Is My Faith Mine?

According to the Bible, faith is defined as "the substance of things hoped for, the evidence of things not seen." (Heb. 11:1) Anyone who is a student of the Bible and who professes to be one of Christ's adherents would have to naturally agree with what faith is, according to God, but such does not seem to be the case nearly so often as what we would think. Often, many who claim to be disciples of Jesus Christ have an entirely different view and definition of what faith is, and it does not match with what God has said about it.

It should go without saying, but we must understand the necessity of accepting what God has said about every matter, including the way He defines faith. If we accept His definition of faith, we must exclude any other definition. I firmly believe that we are saved by faith, for the Bible tells us so (Eph. 2:8; Rom. 5:1), but there is a major divide in the religious world based upon different understandings of what that faith is that saves us. So we must ask: What is real faith?

Based on Evidence. As the writer of Hebrews said, it is "the evidence of things not seen." At this point, many want to say this is where we must take a "leap of faith" and just believe in what we cannot explain. That concept is based on a misunderstanding of what the writer means here. The writer is not saying that our faith must be ‘blind’ — with no visible reason for believing other than "I just know it's right." That is not faith at all. The faith that he speaks of us is one that believes in those things "not seen" because we have seen evidence. Our belief in things not seen (heaven, Jesus, etc.) is based on what God has given us in the written and revealed word. When we read those things, we may come to believe that they are true and that they are real, though we have never seen many of the things that are contained within. I have never seen Abraham, David, Ezekiel, Paul, or even Jesus, but I can believe that they were real people who really lived on earth when I study the word of God and find it to be a reliable record and worthy of believing the accounts that were recorded.
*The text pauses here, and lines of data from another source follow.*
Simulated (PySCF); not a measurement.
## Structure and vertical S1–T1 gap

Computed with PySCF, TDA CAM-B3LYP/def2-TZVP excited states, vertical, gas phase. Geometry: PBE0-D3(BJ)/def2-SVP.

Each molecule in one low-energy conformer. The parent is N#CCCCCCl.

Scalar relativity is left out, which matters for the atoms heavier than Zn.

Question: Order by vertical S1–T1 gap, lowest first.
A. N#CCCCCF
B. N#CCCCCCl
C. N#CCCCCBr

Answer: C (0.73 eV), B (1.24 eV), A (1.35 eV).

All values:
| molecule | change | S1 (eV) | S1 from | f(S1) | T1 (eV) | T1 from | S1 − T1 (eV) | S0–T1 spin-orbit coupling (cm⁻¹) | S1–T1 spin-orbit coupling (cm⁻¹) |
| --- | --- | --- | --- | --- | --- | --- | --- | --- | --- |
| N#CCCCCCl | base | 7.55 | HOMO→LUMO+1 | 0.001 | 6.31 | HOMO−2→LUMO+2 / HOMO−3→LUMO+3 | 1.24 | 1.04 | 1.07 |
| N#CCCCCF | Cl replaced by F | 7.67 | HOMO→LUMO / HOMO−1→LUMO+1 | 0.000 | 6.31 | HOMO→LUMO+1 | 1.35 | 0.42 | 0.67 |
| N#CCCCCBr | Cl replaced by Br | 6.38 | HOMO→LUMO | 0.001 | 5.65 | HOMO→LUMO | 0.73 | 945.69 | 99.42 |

For many today, ‘faith’ in Jesus is based on hearsay, rather than on evidence. Such ‘faith’ would fail the test of a court trial if it were ever challenged. Maybe what is ‘believed’ about Jesus is what is seen on TV, heard from a preacher, or even what they think He is like. They've got some concept of what they think Jesus should be, and that's what they believe in. It is not based on anything they've found in the Bible, for they have never studied it and have never actually weighed the evidence to see if it was true or not. This is not the ‘faith’ that saves us.

‘Faith,’ for many, is more a feeling than a conviction, and many abandon their ‘faith’ when the feeling goes away. The reason for this oft-occurring event is that it never really was faith. To have real faith — the one found in the Bible, the one that saves us — it must have substance and it must be based on evidence, not on a feeling.

A Personal Decision. Throughout the New Testament, whenever faith is mentioned, it is seen as a personal decision one must come to and never something done by popular vote or something that was inherited from one's ancestors. Faith was always a matter of an individual coming to an understanding that the facts were, indeed, true, and worthy of admitting personally that he believed them to be true. At no time was faith ever represented as a matter to be voted on, something one did because their parents did it, or anything other than personal conviction.

When Jesus said, "unless you believe that I am He, you will die in your sins" (John 8:24), He was talking to individuals and the decision they each must make. When Jesus said, "He who believes and is baptized will be saved; but he who does not believe will be condemned" (Mark 16:16), we can see the individual responsibility in the statement, and nothing remotely like something handed down to someone from their parents. That belief was based on the disciples having gone into the world and preached the gospel to every creature (v. 15), not a matter of following what their ancestors had done for generations. If that were the case, they still would have been following the Old Law!

So here is where we must ask ourselves about our own faith. Is it real? Is it mine? Is the faith that I have based on the evidence found within God revealed word? Do I believe in what the Bible teaches — more than just what I've been doing all my life or what my parents have done?

From having sat down with many people over several years, I have observed that many do not have the faith of the Bible, but are doing what they are doing and following the teachings they do, NOT because they have investigated the evidence and searched through the Bible to see what God would have them to do, but because it is what their parents have done all their life. I cannot tell you the number of times I have studied with individuals with an open Bible in front of us, letting them see for themselves what God's word teaches, only to have them say at the end of the study, "I know what it says, but…", and then they "but" the life out of any hopes of true obedience to God's word because it would mean their parents were wrong all those years. Sadly, many do not obey the obvious teachings of the Bible because it conflicts with what their parents taught them and to obey would mean their parents were wrong. Am I willing to admit truth, even when it means admitting others dear to me are wrong?

This is a difficult situation for many, but it is a decision that will affect our eternal destination. Jesus said, "He who loves father or mother more than Me is not worthy of Me. And he who loves son or daughter more than Me is not worthy of Me." (Matt. 10:37) In stronger terms, He also said, "If anyone comes to Me and does not hate his father and mother, wife and children, brothers and sisters, yes, and his own life also, he cannot be My disciple." (Luke 14:26) As difficult as it may be to set aside our relationships and personal feelings, we must understand the benefits outweigh the consequences by far.

So, let's take a look at ourselves and investigate our faith. The apostle Paul admonished the Corinthians to "Examine yourselves as to whether you are in the faith. Test yourselves." (2 Cor. 13:5) I must ask myself: Is my faith mine?